Mail Archives: djgpp/2003/08/12/12:45:51
Hans-Bernhard Broeker wrote:
>> I went to the /info directory, put everything there in one big
>> file and searched this file for keywords.
>
>That's an utterly silly way of using the Info pages. Use a proper
>info reader instead, and you'll get to actually use indices and
>structured lookup.
and why is this better ? I run this from batch, so it's easy and fast.
And I needed keyword-search, not structured lookup.
>> No referrence to kbhit from any of the 4 other mentioned functions.
>
>There may be no cross-link to it, but it *is* mentioned on the conio
>functional category page, see?
well, how could I have known it ? Hinterher ist man immer klueger ;-)
>The real problem was that you obviously read *none* of the docs before
>(or you would have found out the details of _bioskey), not that you
>read them but didn't find the relevant parts.
you can't read all the docs. The problem is always to find what
you need quickly , while ignoring the other stuff.
>> >So what? Did it really not occur to you that you can't have it both
>> >ways --- being informed about new keypresses, but still ignoring keys
>> >pressed a while ago?
>
>> The program below seems to do exactly that :
>
>It doesn't. If you use it as is, it ignores no keypress. It doesn't
>check what key was pressed, either. I.e. if there are 5 old
>key-presses sitting in the queue, the next 5 invocations of this if()

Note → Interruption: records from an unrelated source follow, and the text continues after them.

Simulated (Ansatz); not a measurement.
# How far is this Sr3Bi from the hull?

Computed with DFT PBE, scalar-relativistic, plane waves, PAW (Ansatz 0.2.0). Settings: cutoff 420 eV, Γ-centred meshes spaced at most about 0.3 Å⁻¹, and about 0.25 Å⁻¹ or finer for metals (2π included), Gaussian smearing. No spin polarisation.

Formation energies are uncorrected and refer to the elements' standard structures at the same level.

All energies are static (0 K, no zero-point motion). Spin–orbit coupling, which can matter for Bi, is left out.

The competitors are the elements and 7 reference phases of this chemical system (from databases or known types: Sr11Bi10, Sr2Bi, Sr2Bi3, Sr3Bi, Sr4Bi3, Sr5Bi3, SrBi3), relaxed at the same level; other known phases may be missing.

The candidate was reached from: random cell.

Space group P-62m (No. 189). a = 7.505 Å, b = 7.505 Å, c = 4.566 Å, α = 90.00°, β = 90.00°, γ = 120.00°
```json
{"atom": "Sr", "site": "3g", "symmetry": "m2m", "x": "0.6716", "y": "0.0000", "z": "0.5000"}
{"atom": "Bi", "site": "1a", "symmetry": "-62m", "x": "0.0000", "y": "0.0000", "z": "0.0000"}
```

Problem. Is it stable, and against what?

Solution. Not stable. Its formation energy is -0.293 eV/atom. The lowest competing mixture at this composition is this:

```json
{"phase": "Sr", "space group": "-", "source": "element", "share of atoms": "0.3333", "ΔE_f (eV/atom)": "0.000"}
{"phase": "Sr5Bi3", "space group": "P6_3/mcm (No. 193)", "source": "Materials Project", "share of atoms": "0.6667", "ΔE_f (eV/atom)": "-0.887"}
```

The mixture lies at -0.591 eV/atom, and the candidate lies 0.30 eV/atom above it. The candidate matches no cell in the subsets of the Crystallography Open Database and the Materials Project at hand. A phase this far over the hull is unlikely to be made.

>construct _will_ execute the body, regardless of whether the pressed
>key was <ESC> or something else, and regardless of when those key
>presses happened.
don't know what you mean. It's just what I want and it works fine
and you said it does what the asm-snippet does, and it does indeed,
and I'm happy with it.
As soon as you press esc , the program terminates.
No matter what other keys were pressed before.